For almost as long as they have been the Tennessee Titans, this franchise has been searching for help at the wide receiver position.
Few times in the franchise’s time in Tennessee has it been able to boast of having two solid starting receivers, much less any depth for sub-packages or in the event of injury.
Once again heading into training camp, the Titans have question marks at the receiver position. There is such a question that the two starting receivers from OTAs and mini-camp weren’t even on the roster last year. Rookie Tajae Sharpe has been the talk of camp with his precise route running and solid hands. Now the pressure ramps up a notch as camp an preseason approach. The other starting receiver thus far has been free agent import Rishard Matthews, who is cut from the same cloth as Sharpe, in that route-running and good hands are his trademarks as well.
Other than how the pecking order shakes out, the other biggest issue is how many receivers will Mike Mularkey keep on the roster. Last year, Ken Whisenhunt kept only four receivers and opted to open the year with five tight ends instead.
Among the holdovers at the receiver position, two of them are in make-or-break years entering the final years of their contracts. Kendall Wright, once a promising star with 94 catches in 2013, has fallen off due to a change in the offense and injuries, slumping to 57 catches in ’14 and just 36 last year in an injury-plagued season. The Titans have told Wright that he must be more precise in his routes, and his role now looks to be as a slot receiver, which should help him.

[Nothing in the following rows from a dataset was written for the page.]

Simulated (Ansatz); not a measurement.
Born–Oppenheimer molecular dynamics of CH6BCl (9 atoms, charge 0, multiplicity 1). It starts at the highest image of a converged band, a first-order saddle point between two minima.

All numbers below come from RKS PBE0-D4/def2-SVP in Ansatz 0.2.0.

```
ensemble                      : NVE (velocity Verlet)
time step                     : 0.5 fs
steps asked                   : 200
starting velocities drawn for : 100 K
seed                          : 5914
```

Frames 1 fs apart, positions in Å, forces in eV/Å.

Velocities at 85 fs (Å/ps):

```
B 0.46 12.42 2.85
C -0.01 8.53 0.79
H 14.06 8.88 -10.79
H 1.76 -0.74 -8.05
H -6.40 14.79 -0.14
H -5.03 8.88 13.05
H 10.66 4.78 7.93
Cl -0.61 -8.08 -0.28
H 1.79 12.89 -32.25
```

The other player in make-or-break mode is Justin Hunter, whose athleticism has never translated into consistent playmaking. Hunter has also been bothered by injuries and is coming off a broken leg from 2015. While Hunter’s productivity has been inconsistent, he has too much talent to be turned loose on the street.
The wild-card in the receiver corps is second-year pro Dorial Green-Beckham, who caught 32 passes for 549 yards and four touchdowns as a very raw rookie. Mularkey has emphasized that DGB must become more of a student of the game and get himself in top shape. If those things happen, he has the physical size (6-5, 230) and skills to be a No. 1 type receiver. But, by pushing Sharpe and Matthews ahead of him on the depth chart, the Titans are showing that the spot won’t just be handed to DGB on talent alone.
If the Titans keep a sixth receiver, it could come down to veteran Harry Douglas or return man Tre McBride. The Titans like Douglas’ veteran leadership and what he brings in that regard, but that alone won’t be enough for a roster spot. Last year, Tennessee dropped veteran Hakeem Nicks at the end of camp.
McBride likely would have to win the kickoff return job in order to beat the odds, while another holdover from last year, Andrew Turzilli, faces even longer odds, and would start the year on suspension from a PED violation, if he sticks on the roster.
The numbers at receiver are stronger than a year ago, which should make for more production. But camp will be interesting to see just how the pecking order shakes out at a position where stability has eluded the Titans over the years.